More authors coming to town this week
Published 12:00 am Friday, September 30, 2011
Book signing season is getting ripe this week with three signings, Thursday, Friday and Saturday at Literary Bookpost, 110 S. Main St.
Wilmington humorist Celia Rivenbark will have a special early afternoon author chat and book signing Thursday, Oct. 6, 1-3 pm. Refreshments will be available.
Rivenbark is a much sought-after speaker across the Southeast, an author who, as Deal Safrit of Literary Bookpost says, “we have been trying to get for years. This time, we were fortuitous enough to be in the right place at the right time, as Literary Bookpost will be a stopoff point for Rivenbark as she heads to Hickory for a speaking engagement with the N. C. Library Association. We’re thrilled to host her with her new book, and anticipate a crowd.”
Rivenbark’s new book, “You Don’t Sweat Much for a Fat Girl: Observations on Life from the Shallow End of the Pool,” follows five books which have all been huge Southern bestsellers, beginning with “Bless Your Heart, Tramp,” published in 2000 by the now defunct Coastal Carolina Press. Fortunately, Rivenbark’s current publisher, St. Martin’s Press, has re-issued this first title, so all six of her books remain in print and will be available at the signing on Thursday.
“Bless Your Heart, Tramp” was nominated for the James Thurber Prize, and her second book, “We’re Just Like You, Only Prettier,” was a finalist for the Thurber.
Since that time, Rivenbark has consistently had her books nominated for accolades and awards, including best title in 2006 by Entertainment Weekly for “Stop Dressing Your Six-Year-Old Like a Skank” and SIBA Non-Fiction Book of the Year nominations for “Belle Weather” and “You Can’t Drink All Day If You Don’t Start in the Morning.”
“You Don’t Sweat Much for a Fat Girl” continues the Rivenbark humorist tradition. With 28 essays covering everything from menopause to high school science fairs, yoga, marriage and several animal tales, her Southern ability to foist side-splitting humor upon her readers continues unabated. There is more than one reason Rivenbark has been called a female reincarnation of Dave Barry, and she has been referred to as such by more than one critic.

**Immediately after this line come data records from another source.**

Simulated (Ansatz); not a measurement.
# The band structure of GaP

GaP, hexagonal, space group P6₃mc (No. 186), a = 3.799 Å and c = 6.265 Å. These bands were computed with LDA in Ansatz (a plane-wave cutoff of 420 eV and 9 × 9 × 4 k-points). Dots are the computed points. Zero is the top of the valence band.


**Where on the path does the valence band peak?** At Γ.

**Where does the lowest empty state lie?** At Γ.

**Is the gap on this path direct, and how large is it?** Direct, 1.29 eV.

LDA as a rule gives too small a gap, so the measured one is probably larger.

Rivenbark was born and raised in Duplin County. Her grandmother’s house, just across the street from where she grew up, had the first indoor plumbing in Teachey, an oddity that at one time actually attracted sightseers to observe the toilet flushing.
The weekly Wallace Enterprise was the first newspaper she wrote for, from which she moved on to the Wilmington Morning Star and now works for the Sun News in Myrtle Beach, S.C. Rivenbark and her husband Scott live in Wilmington, N.C., with her daughter, Sophie.
Something for the kids
Two children’s authors make return appearances to Literary Bookpost for the October Night Out on the Town. Beginning at 6:30 p.m. on Friday, Oct. 7, Dicy McCullough will read from and sign her new illustrated book on the children’s floor of the Bookpost.
“Tired of School,” the followup to her previous book, “Tired of My Bath” and the second in the John Allen series, continues the story of the little boy who is tired of many things. In this tale, told in simple and rhyming text perfect for small children, John Allen is tired of going to school. Once he begins to see all of the positive “extras” that school offers (new friends, good grades, etc.), John Allen realizes that school just might be fun.
McCullough, a frequent contributor to the Salisbury Post, is a published poet and a member of a writing group, the Salisbury Scribblers. She has degrees in education and is a teacher.
At 7 p.m., children’s author Kathleen Churchyard joins McCullough in the children’s section for a repeat visit with her novel for young girls aged 8-12, “Bye for Now,” a Literary Bookpost staff pick.
“Bye for Now” is the new novel for young readers by North Carolina resident Churchyard where 11-year-old “Wishers” from all over the world are in a Freaky Friday kind of mix-up.
Robin, from Concord, suddenly finds herself in the body of Fiona, in London, but the real Fiona is in Japan; and the girl in Robin’s body in North Carolina is actually from India. Robin only has a couple of weeks to try to get everyone sorted out so that the girls can try to get home. In the meantime, she has to use all of her strengths to maintain Fiona’s perfect life. Luckily, past and current “Wishers” are there to help, as well as email and the Internet (thank you Google and Facebook).
Churchyard, who has lived all over the world, now calls Concord her home. She lives there with her husband and two daughters (one of whom inspired “Bye for Now”).
How about a little Punk-Goth?
Literary Bookpost will introduce a new talent to Salisbury when it hosts Stephanie L. Schmitz signing her novel “Let It Bleed” on Saturday, Oct. 8, 1-3 p.m. Schmitz lives in Charlotte with her husband, son and four cats. As a teenager in Chicago in the 1980s, Schmitz was heavily influenced by the punk, gothic and industrial music scenes of the period. These influences carry over heavily in her writing.
“Let It Bleed” is Schmitz’s debut novel, a somewhat stream-of-consciousness work based upon the punk-goth scene of middle America. It has variously been described as a Madonna and Christ tale and as a Goth retelling of the Gospel. There are two central characters in the book, the Razorblade Boy, lead singer with an obscure industrial band, and the Dead Girl, a wandering, bruised waif living on the edge of madness. One’s the voice of youth, the other, the mother of the next savior of the human race. But, there is a problem — the Dead Girl was only meant to produce the savior, not fall in love with the Razorblade Boy.
“Let It Bleed” is populated with remarkable characters with names such as Corporate Boy and Dolphin Boy; but, there are also characters with names such as Sophia. The industrial bands of the period and beyond are quite prominent. The prose is often poetic and quite mesmerizing, and often the action moves at the pace of a thriller.
“Let It Bleed” is an excellent addition to the punk-goth genre which is far too often dominated by romance-heavy novels. Schmitz should develop a good following if she continues to write in this genre.